Between school being back in session, and a busy social weekend, I’ve been exhausted and things have been crazy. There’s tons to tell, kids, so instead of blow-by-blow accounts, I’ll do a recap of “noteworthy” items of the last ten days.
At least I wasn’t the only one who saw the danger
Three of my mom’s best friends live here in the US, and they are my surrogate “moms” – I call them “aunts” – who look after me, offer me their homes for holidays, and are constantly attempting to find me boyfriends or potential husbands (something my mom doesn’t do, thankfully!). One such aunt called me last week. We’d lost touch and hadn’t talked in forever. Part of it had to do with the fact that -as life would have it- her sister is the Engineer’s godmother. I didn’t know this until about 2 years into my relationship, when things were already bumpy and I figured I’d better not talk to my “aunt” about the Engineer.

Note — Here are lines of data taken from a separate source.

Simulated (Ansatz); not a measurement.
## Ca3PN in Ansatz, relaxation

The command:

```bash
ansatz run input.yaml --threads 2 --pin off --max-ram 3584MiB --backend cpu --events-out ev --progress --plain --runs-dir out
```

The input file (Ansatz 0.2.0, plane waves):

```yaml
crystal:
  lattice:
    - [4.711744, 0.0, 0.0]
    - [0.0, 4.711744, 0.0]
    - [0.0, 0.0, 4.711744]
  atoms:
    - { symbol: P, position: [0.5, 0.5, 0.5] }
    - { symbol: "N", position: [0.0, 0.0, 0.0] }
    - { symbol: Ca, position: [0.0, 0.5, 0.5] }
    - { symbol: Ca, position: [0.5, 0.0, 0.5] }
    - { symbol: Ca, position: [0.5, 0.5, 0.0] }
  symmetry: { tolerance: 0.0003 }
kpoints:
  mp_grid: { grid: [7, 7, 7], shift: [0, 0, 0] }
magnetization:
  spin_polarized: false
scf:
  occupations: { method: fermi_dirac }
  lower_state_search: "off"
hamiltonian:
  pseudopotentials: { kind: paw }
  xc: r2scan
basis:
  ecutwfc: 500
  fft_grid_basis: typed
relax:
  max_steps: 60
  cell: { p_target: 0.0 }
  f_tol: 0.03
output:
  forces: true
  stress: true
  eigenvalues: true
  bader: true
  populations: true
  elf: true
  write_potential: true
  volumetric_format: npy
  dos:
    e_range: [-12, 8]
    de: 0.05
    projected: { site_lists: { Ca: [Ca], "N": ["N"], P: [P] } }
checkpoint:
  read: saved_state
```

A few nights ago she called me and opened her heart: “About your relationship with that boy… Can I be honest? When my sister told me about it, I was so scared for you. Don’t get me wrong, I know he is a very nice boy, my sister really loves him, but…. Well, you know his family situation right now, he’s completely sucked in by all those problems, and the mom… The mom is super attached to him and all I could think was how bad you would have it if you married him. He would never have put you in the place you deserve, his mom is always first. I was so relieved when I heard you broke up. I mean, even my sister told me: ‘I feel bad for the girl, I heard she is really great… But Engineer is not a good partner right now’”
Hm. Saying that I’m glad I’m out of that mess doesn’t even explain it. I also saw those things, but tried to ignore them, until I couldn’t.
My dad and I may have problems sometimes, but he still has my back
I call my dad on Sundays. He is not a phone person, so our calls are usually short, which is fine by me. Our relationship has been steadily improving since we started talking again after our fallout last year (recapped here), especially since I think he has noticed that by pouting he achieves nothing. At any rate, I told him about the fact that I’m moving on from the Engineer and there’s a certain European in the horizon.
Going into convo mode, you should know the following: “the ghost” is my dad’s name for my mom (I know, I know), and I try to not talk to my dad about my mom and Stepdad, for obvious reasons. Finally, the italics are my thoughts.
Me: So, I’m kinda seeing someone.
Dad: I know, your brother told me
Me: (aha, little blabbermouth!) Oh. Well, it’s been almost a month that I’m seeing him.
Dad: Did the ghost meet him?
Me: No. The quickest way to scare a man is to introduce him to your mom two weeks into dating. Plus, I wasn’t going to let him meet Stepdad, with the mood he was in. (ohhh f*ck!)
Dad: What do you mean? What mood?
Me: (oh well, at some point he’s gonna have to find out) Oh, nothing. I get along with Stepdad, but on small amounts, so 10 days of vacation were difficult. I care for him, but we don’t see eye to eye, which leads to discussions.
Dad: Why do you care for him?
Me: (oh, daddy is jealous!) I mean, you know, you share meals, a life with someone, you grow to care for them. That’s all. But I have little patience for his bad moods, he sometimes barks at me and he did it this vacation.
Dad: What did your mother do when he barked at you?
Me: (half-lying) Oh, she wasn’t there, but she has my back
Dad: (angry grunt). He needs to know you bark back and it’s not OK to bark at you. Hmmmpfff.
Heehee… With all his bad moods, my dad is cute when he defends me.
Honesty really is the best policy
The European has been a sweetheart, we saw each other last week for four days straight, going on dates and to dinner with our friends. On Saturday, we talked.
I was super honest, but concise, I didn’t want to talk about the Engineer, but about where I am right now. I told him I wasn’t expecting to meet anyone, let alone anyone that would interest me enough to make me take a step forward, 4 months after my “divorce”. I told him I liked him, but that I was scared and needed to take things slow. He looked at me and said, “that’s a lot like where I am and I am happy to take it slow”
What you guys don’t know is that he also went through a break-up around the time I went through mine, so both our hearts are on the mend and we didn’t want necessarily to find anyone. So we talked about not wanting to be the other one’s rebound and how, because we really like each other we want to thread lightly.
I have always had the problem of being too guarded when I start a relationship. I’m always too afraid to be hurt. Then, once I trust, I open up too much and eventually get hurt. One thing I’ve been working on is knowing how to find a balance. The talk with the European was definitely a step in the right direction and I have to say I feel very relaxed.
So that’s it…. and it’s the short version!